PHAN (UPDATED) Sep-17-2007 (830 words) xxxn

Church officials examine book by theologian Father Peter Phan

By Carol Zimmermann
Catholic News Service

WASHINGTON (CNS) -- Church officials are examining a book written by a Vietnamese-American theologian, Father Peter Phan, for possible ambiguities on the unique role of the Catholic Church in the framework of religious pluralism.

"There has been correspondence and dialogue" between Father Phan and the U.S. bishops' Committee on Doctrine, according to Father Thomas Weinandy, a Capuchin Franciscan who is executive director of the U.S. bishops' Secretariat for Doctrine and Pastoral Practices. Father Phan is a member of the theology department at Jesuit-run Georgetown University in Washington.

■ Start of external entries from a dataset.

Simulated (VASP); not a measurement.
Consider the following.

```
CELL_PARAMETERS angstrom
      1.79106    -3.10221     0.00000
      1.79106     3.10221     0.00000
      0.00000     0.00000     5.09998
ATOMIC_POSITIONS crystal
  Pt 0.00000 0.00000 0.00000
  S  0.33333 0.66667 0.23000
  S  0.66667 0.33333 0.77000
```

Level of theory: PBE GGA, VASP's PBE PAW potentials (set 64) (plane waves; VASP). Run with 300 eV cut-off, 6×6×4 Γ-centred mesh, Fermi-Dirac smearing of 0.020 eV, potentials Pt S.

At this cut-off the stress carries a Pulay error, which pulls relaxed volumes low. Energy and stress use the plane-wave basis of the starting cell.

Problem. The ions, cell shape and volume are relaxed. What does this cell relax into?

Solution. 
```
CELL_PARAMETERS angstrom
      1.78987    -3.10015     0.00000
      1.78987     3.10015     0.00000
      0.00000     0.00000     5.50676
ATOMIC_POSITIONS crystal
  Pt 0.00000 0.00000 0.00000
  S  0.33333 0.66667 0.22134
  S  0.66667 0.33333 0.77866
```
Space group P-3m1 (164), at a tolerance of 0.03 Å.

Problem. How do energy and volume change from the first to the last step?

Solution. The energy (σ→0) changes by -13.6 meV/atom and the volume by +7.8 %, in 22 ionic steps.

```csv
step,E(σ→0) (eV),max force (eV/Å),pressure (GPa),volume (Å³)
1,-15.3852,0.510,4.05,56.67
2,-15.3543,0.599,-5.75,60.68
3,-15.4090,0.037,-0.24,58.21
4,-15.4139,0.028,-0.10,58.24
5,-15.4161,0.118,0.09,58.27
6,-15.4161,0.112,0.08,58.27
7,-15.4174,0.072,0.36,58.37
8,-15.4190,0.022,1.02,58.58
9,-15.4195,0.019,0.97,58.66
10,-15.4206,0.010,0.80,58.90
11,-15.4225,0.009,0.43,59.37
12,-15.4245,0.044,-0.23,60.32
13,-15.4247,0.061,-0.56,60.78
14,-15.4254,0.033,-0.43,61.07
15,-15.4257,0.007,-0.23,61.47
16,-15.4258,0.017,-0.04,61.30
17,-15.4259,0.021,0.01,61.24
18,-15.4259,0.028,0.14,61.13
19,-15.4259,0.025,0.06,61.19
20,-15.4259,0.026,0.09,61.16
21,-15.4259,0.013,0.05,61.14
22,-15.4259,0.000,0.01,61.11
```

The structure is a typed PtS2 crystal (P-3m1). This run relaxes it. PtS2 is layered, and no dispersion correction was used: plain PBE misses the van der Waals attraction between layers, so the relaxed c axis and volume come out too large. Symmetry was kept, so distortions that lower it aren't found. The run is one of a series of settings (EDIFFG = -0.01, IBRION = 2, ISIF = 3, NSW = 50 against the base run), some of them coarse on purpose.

Father Weinandy told Catholic News Service Sept. 13 he could not comment on the private dialogue in order to "respect the privacy of Father Phan and the work of the committee."

A Sept. 12 story by the National Catholic Reporter said the Vatican Congregation for the Doctrine of the Faith has voiced concerns about Father Phan's book, "Being Religious Interreligiously: Asian Perspectives on Interfaith Dialogue," published in 2004 by Orbis.

NCR said the congregation's primary concern over the book is that it is "notably confused on a number of points of Catholic doctrine and also contains serious ambiguities."

An official at the Vatican Congregation for the Doctrine of the Faith said the congregation had no comment on the report. Father Phan could not be reached for comment by CNS.

The central issues of concern, according to the article, included the book's unclear descriptions on Christ's role as universal savior, the function of the Catholic Church in salvation and the value of non-Christian religions.

Although Father Phan was reportedly asked to write an article clarifying these issues and to request Orbis not to reprint the book, the theologian had not yet complied with these requests, according to the NCR report.

Father Phan, a former Salesian, is a priest of the Dallas Diocese who came to the United States as a refugee from Vietnam in 1975. He holds the Ellacuria chair of Catholic social thought in the theology department at Georgetown.

The priest, who has three doctorates, is a former president of the Catholic Theological Society of America. Along with his teaching position at Georgetown University, he is also on the faculty of the East Asian Pastoral Institute in Manila, Philippines, and Liverpool Hope University in England.

He has published numerous theological writings particularly on Asian Christianity and global issues affecting the Catholic Church.

In a statement released Sept. 13 by Georgetown University, a spokeswoman said university officials were aware of the correspondence between Father Phan and church officials but they respected the "privacy of that exchange."

"Georgetown University embraces academic freedom and supports the free exchange of ideas in order to foster dialogue on critical issues of the day, especially those related to faith, ethics and international affairs," the statement said.

One idea in Father Phan's book that is in dispute is that of religious relativism, or that many faiths offer valid spiritual paths. That notion does not coincide with "Dominus Iesus," a Vatican document published in 2000 which stated firmly that Christ and the Catholic Church are necessary for salvation and rejected the idea that "one religion is as good as another."

A similar theme was reiterated this summer in a brief document in which the Vatican's doctrinal congregation reaffirmed that the Catholic Church is the one, true church, even if elements of truth can be found in other churches and communities.

The inquiry into Father Phan's writing is reminiscent of the Vatican investigation into the writings of Jesuit Father Jacques Dupuis, an expert on religious pluralism, who died three years ago.

The Belgian-born priest's book, "Toward a Christian Theology of Religious Pluralism," was closely examined by the doctrinal congregation from 1998 to 2001. After the three-year study, the congregation concluded the book contained no doctrinal errors, but said there were "ambiguities and difficulties on important points which could lead a reader to erroneous or harmful opinions."

Terrence Tilley, president-elect of the Catholic Theological Society of America and chairman of the theology department at Jesuit-run Fordham University, told CNS Sept. 14 that he could not comment in depth over the inquiry into Father Phan's book without having seen the documents about it firsthand.

But he noted that the book grapples with "rather technical" theological issues and also stems from a unique Asian perspective.

Tilley said the book examines "how we can live out our tradition in the midst of other traditions" -- an issue that he said "needs to be explored more fully."

He said he is confident this concept can be further developed, noting that these types of discussions take time, such as the "400 years to come to an understanding with Lutherans about faith and works" and the past 40 years of coming to "understand how God's grace comes to non-Christians."

"It seems perhaps premature to end the exploration," he said, "or to say only one path forward is open -- without more theological disputation."